Editor's Note: Originally published 30 July 2014.

10. “Bedlam in Belgium”
(Flick of the Switch, 1983)

This is a massively underrated barnstormer from the boys off the much-maligned (unfairly, I think) Flick of the Switch. The album was missing Mutt Lange, but the Youngs did have his very capable engineer, Tony Platt, as co-producer in the studio at Compass Point in the Bahamas. Tony’s a real pro. I think he did a perfectly fine job on this album, which also features the slamming “Nervous Shakedown”.

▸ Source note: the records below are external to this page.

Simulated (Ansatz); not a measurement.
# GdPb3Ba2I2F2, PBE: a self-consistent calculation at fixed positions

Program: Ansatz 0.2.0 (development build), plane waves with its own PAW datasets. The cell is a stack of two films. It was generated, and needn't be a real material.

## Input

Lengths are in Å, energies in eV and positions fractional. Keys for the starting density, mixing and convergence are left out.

But what I find most interesting about “Bedlam in Belgium” is that it’s based on a fracas that broke out on stage in Kontich, Belgium, in 1977, involving Bon Scott, the rest of the band, and the local authorities. AC/DC had violated a noise curfew and things got hairy.

Yet Brian Johnson, more than half a decade later, wrote the lyrics with such insight; almost as if he was the one getting walloped by the Belgian police: He gave me a crack in the back with his gun / Hurt me so bad I could feel the blood run. Cracking lyrics, Bon-esque. Unfortunately for Brian, he was removed from lyric-writing duties from The Razors Edge (1990) onwards. All songs up to and including 2008’s Black Ice are Young/Young compositions.

Who’ll be writing the songs on the new album AC/DC has been working on in Vancouver? AC/DC fans can’t wait to hear them. Nor can I.

9. “Spellbound”
(For Those About to Rock We Salute You, 1981)

"Spellbound" really stands as a lasting monument to the genius of Mutt Lange, a man whose finely tuned ear and attention to detail filed the rough edges of Vanda & Young–era AC/DC and turned this commercially underperforming band for Atlantic Records into one of the biggest in the world. On “Spellbound” AC/DC sounds truly majestic. Lange just amplifies their natural power an extra notch. It’s crisp sounding, laden with dynamics and just awesome when Angus launches into his solo.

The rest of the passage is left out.